Chapter 23. Code coverage

Erlang.mk provides support for code coverage via the tool cover that comes with Erlang/OTP. Code coverage lets you see what parts of your code are covered by the tests.

23.1. Enabling cover when running tests

To run tests with code coverage enabled, simply define COVER=1 either on the command line or in your Makefile:

$ make tests COVER=1

When running the targets tests or check the code coverage report will be built automatically. This is not the case for test framework specific targets, however. In those cases you can generate the reports manually:

$ make eunit proper COVER=1
$ make cover-report

Note that Common Test has some support for cover built-in and that it will generate code coverage reports in the Common Test logs regardless. The report that Erlang.mk generates is however common to all test frameworks and might be more useful.

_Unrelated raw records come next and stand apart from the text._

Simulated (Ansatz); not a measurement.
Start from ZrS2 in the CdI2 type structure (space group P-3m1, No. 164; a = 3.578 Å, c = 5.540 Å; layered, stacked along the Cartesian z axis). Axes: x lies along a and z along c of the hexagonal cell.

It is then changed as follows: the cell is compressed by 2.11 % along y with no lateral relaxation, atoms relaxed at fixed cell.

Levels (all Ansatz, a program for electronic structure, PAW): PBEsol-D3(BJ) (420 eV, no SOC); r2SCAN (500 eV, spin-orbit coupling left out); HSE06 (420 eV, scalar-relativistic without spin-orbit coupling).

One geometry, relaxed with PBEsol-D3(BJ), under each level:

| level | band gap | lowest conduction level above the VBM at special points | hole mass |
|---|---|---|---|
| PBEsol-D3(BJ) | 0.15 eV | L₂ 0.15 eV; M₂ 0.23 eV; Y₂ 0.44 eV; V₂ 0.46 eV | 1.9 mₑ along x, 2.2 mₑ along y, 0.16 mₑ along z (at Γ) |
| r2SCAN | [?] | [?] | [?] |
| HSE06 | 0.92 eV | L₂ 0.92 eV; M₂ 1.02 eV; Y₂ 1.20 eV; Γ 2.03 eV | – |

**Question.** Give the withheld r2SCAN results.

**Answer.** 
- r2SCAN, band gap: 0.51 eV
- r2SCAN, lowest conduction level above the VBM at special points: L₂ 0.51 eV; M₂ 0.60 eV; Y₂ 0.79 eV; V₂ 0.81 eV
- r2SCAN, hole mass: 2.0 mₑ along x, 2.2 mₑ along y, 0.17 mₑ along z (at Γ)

23.2. Adding applications to the cover report

By default Erlang.mk will include all the applications in the code coverage report, except external dependencies.

To include some dependencies in the report, you can define the COVER_DEPS variable:

COVER_DEPS = cowlib

When using multi application repositories you can exclude some applications by defining the COVER_APPS variable:

COVER_APPS = presence backend

23.3. Removing modules from the cover report

By default Erlang.mk will include all modules in the cover report.

To exclude some modules from the report, you can define the COVER_EXCLUDE_MODS variable:

COVER_EXCLUDE_MODS = cowboy_app cowboy_sup

23.4. Configuring paths

By default Erlang.mk will store coverdata files and code coverage reports under the cover/ directory. The variables COVER_DATA_DIR and COVER_REPORT_DIR can be set to use a different location.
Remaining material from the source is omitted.